The “Bully” Breed

At 5AM on Saturday morning, there was a scratching at the sliding glass door in my bedroom.

Outside, looking huge and muscular and scared and pitiful was a full grown white and black male pitbull. At first I was unsure as to whether or not to let a strange dog in to my house – I have two kids. a pregnant belly, and a 6-month old pitbull named Leo, so letting in any strange dog, regardless of breed, is risky. But he looked so pathetic that I opened the door and held out my hand, which he sniffed gingerly before strolling in.

Leo was immediately excited to have a new friend, because Leo is a doofus and thinks everyone is his friend. In this case, he was right. Despite being twice his bulk and age, the new guy rolled around playfully with my little pup, nibbling gently and emitting a contented noise that can best be described as an oink.

When they calmed down I inspected this gentle giant who had likely become scared at the sound of fireworks and somehow escaped his home. Because he definitely belonged to someone – his nails were clipped and he was obviously well fed.

He also had, around his neck, a length of heavy five pound chain to serve as his “collar”. There were no tags attached. He was not neutered. He was far filthier than he should have been for a dog that had only been out a day or two. He had small wounds on his legs in various stages of healing. I concluded that he was probably kept outside most of the day. The weather here has been in the 90s and 100s for weeks. Given that he had no tags and his testicles were still in tact, I doubted if he had been adopted from a shelter, which meant he most likely didn’t have his shots either.

I removed the “collar” immediately.

I kept them both in the bedroom and set an alarm for myself to go off before my girls typically wake up – I still didn’t know how he’d be around children.

He met Evie first, and remained perfectly still as she stroked his massive head and cooed at him. He didn’t wiggle around or get excited, although he did try to put his paws on her shoulders but I intervened. He did just as well with Guin.

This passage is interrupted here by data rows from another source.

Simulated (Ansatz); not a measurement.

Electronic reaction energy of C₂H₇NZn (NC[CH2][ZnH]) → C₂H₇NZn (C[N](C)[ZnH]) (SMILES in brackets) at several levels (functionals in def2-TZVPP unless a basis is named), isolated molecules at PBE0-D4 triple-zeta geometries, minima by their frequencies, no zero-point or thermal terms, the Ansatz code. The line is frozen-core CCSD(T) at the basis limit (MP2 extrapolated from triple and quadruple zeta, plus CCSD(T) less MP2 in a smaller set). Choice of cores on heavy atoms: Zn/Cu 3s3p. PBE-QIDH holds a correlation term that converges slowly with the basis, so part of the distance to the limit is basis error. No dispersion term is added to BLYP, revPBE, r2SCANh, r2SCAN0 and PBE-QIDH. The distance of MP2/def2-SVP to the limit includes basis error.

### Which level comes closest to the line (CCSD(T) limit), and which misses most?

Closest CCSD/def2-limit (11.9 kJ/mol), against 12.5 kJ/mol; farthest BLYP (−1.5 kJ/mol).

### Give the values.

He didn’t bark. He didn’t bite. He didn’t scratch. He didn’t growl. By the middle of the day Saturday I was convinced that he was nothing more than a gargantuan baby who snored while he napped and made an oinking noise when he was happy. We wanted to keep him – an older dog, especially a pitbull, stands little chance of being adopted from a shelter. If his owners put up posters or came looking for him, they could have him back – but I made up my mind that they would not leave my home with that fucking chain that was around his neck and that I would thoroughly berate them for not neutering him, bathing him, or treating the numerous cuts and gashes on his legs.

That night, he fell asleep on Guin’s bed with her. She covered him up and gave him her stuffed pig. She fell asleep holding his paw.

Sunday, my landlord came over to fix the air conditioner. She took one look at our new addition and demanded we get rid of him – pitbulls are an “aggressive breed” and aren’t allowed by her insurance. Apparently there’s a clause buried somewhere in the lease that prohibits them as well. Leo, evidently, doesn’t look enough like a pitbull for her to notice because she said nothing about him.

So, these people at an insurance company who have never met this dog, or touched this dog, or played with him or snuggled him, have deemed him vicious, violent, dangerous, aggressive because of shitty fucking dog-owners who train them to be that way. The same can be said of Rottweilers, Dobermans, and Chows, and a laundry list of other breeds that are misunderstood.

Funny. Dalmatians are notorious for hating children. Every chihuahua I’ve met has bitten at least one person during their lifespan. I’ve known goldens who have attacked other dogs and Jack Russells who have turned on their owners. I’ve known labs that have killed cats.

But I could own any one of those breeds, and that would be acceptable. Because it’s not a pitbull.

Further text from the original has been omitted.